Here’s a news release from Bill Seymour, the communications director at the state Department of Motor Vehicles, with some editing by the Blogster.
“Connecticut’s new two-hour training requirement for parents, the first in the nation when adopted in 2008, is successful in its aim to educate parents about safety risks and other issues associated with their teenager driving for the first time. A recent federally funded survey done for the DMV shows that 85 percebnt of the parents reported that the training gave them more information to use in their parenting responsibilities with a teen driver; 82 percent they would recommend these classes to parents of other teen drivers, and nearly half said that the session caused them to do something different to improve their own training of their teen drivers.
The survey also measured their knowledge and understanding of some critical issues with teen driving. While only about half knew that teen brain development issues could impair their driving, more than 65 percent were aware of the basic passenger restriction and curfew laws. This is the first such study done in the country on a required parent information session in the training process for teen drivers.

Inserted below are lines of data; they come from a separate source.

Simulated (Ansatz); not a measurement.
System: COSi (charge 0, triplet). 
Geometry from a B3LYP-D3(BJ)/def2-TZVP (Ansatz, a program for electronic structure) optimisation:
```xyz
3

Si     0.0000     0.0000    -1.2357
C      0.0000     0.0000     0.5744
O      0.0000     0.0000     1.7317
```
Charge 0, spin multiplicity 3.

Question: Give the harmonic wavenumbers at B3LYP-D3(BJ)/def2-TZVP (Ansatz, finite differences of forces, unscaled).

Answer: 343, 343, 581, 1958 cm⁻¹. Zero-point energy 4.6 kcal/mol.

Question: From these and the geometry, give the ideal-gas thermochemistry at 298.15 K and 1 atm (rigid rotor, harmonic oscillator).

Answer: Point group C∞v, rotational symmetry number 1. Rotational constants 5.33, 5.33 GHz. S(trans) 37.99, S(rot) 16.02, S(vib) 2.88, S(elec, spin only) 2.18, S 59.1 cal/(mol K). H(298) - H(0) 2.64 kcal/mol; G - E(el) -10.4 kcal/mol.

In the survey, almost half the parents also said that because of the training, they were doing things with their young drivers they would not have done otherwise, such as enforcing the laws, reminding young drivers about the laws and dedicating more quality time for instruction. Almost all parents were satisfied that all relevant topics were covered during the course.
All new drivers in Connecticut are required to take an eight-hour safe driving practices course at a driving school. Parents are required to attend two of these hours with their young driver to learn about various safety matters. The Department of Motor Vehicles provides driving schools with a general list of topics that must be covered in the two-hour parent/teen session.”